[Ffmpeg-devel] Re: fastmemcpy in ffmpeg

Wed Sep 27 12:49:16 CEST 2006

Rich,

You seem take this technical question personal.
Please don't do this.

I was stating known facts, you can take them or not.
You don't have to believe me you can verify all with a CPU manual
or you can get the same numbers from companies like AMD or INTEL.

Rich Felker wrote:
> On Tue, Sep 26, 2006 at 12:30:10PM +0200, Gunnar von Boehn wrote:
> 
>>>No, multimedia apps profit and everyone else loses. fastmemcpy is
>>>several times slower for tiny copies, which are the only thing that
>>>_normal_ apps ever do. The only type of memcpy that belongs in libc is
>>>the ultra-trivial implementation which (on the i386 family) happens to
>>>also be the fastest implementation that works on all cpu generations.
>>>Anything like fastmemcpy requires either cpu-specific libc or runtime
>>>cpudetect, the former of which is probably not acceptable for most
>>>users and the latter of which will be horribly slow for the common
>>>cases...
>>
>>I have to disagree, politely.
>>
>>- A CPU optimized version will easely be faster
>>  than the normal version for sizes higher than 64/128 byte.
>>
>>- An optimized version will be about twice as fast
>>  for sizes higher than 500 byte / 1KB.
> 
> 
> Proof???

Don't get silly.
For a start, I'e written benchmarks for several CPUs in the regard. But 
you don't need to trust me, take a look at the recommendations of AMD 
and INTEL.
Here is a link to AMD's recommended memcpy:
http://www.greyhound-data.com/gunnar/glibc/memcpy_amd.cpp

> Anyway keep in mind, many many uses of memcpy are MUCH smaller than
> this, sometimes only 4-8 bytes! For example, qsort needs memcpy.

Yes, the typical usage of memcpy ranges from 1 byte to many Megabytes.
Mind that Memcpy as routine has a setup cost and a cost per copied byte. 
If you increase the setup cost by 10% but reduce the cost by byte per 
50% then this might hurt performance for tiny copies of 1-8 bytes but it 
will give you a big advantage on longer copies.
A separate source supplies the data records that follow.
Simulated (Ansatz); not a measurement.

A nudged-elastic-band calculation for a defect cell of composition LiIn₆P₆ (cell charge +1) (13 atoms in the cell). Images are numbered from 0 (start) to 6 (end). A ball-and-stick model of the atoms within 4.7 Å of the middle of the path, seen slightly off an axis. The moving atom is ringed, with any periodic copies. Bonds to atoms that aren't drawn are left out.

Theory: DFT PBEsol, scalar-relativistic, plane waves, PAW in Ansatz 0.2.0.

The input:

>>- The added overhead for all memcpy is just one " if( size>128 ){ "
>>  If you tune this branch that it defaults (falls through)
>>  to the smaller size routine then you can get this "if"
>>  for 1 clock or less on many CPUs. The overhead for this is totally 
>>neglectable.
> 
> 
> There are already several conditionals for handling unaligned copies
> and such. Adding yet more code size means you use more cache lines,
> which is unacceptable. Increased code size is the leading cause of
> unpredictable performance loss, and core library code that will be
> called from all sorts of situations must especially be kept to minimum
> size.

While code size is a factor you are forgetting two thinks:

A CPU optimized memcpy might increase code size of the core library by 
something in the range of 16-64 bytes. But what impact has loading some 
extra 32 byte of code when you are copying 1 KB, 10 KB or 1 MB of data?
Answer: None

An optimized streaming memcpy will make more than up for the extra code 
lines, as it is not suffering from memory read stalls and bus bubles as 
a naive routine always does. This will make a 100% difference in speed 
for longer copies.

A trivial copy, like you favor, has the side effect of trashing the 2nd 
level cache. So you will loose your data and code cache which of course 
will have a very negative impact on overall performance.

>>Please mind that the ultra trivial implementation is only
>>the fastest implementation for CPUs without any 2nd level cache.
>>Its real slow for CPUs with 2nd level cache.
> 
> 
> This is not true at all. The trivial implementation is "rep movsd" and
> is extremely fast, just not quite as fast as mmx/prefetch tricks.

For tiny copies smaller than ONE CPU cache line! - movsd is good.
Its a fact, that for bigger copies (of 1 KB or more) you will only 
achive about 25%-60% of the performance of an streaming optimized copy.

But you don't need to believe me, simply ask or trust AMD or INTEL or 
IBM on these numbers.

Whats the point in buying memory with DDR400 or faster
if your memcpy cripples the bus transmission rates to PC133 speed?

>>If you want to see examples for a very effeciant handling of such cases 
>>and how to install optimized routines on runtime then please have a look 
>>at the source of MAC OS X.
> 
> 
> Sounds like a good place to find very very bad code...

I appreciate your sense of humor. ;-)

Cheers
Gunnar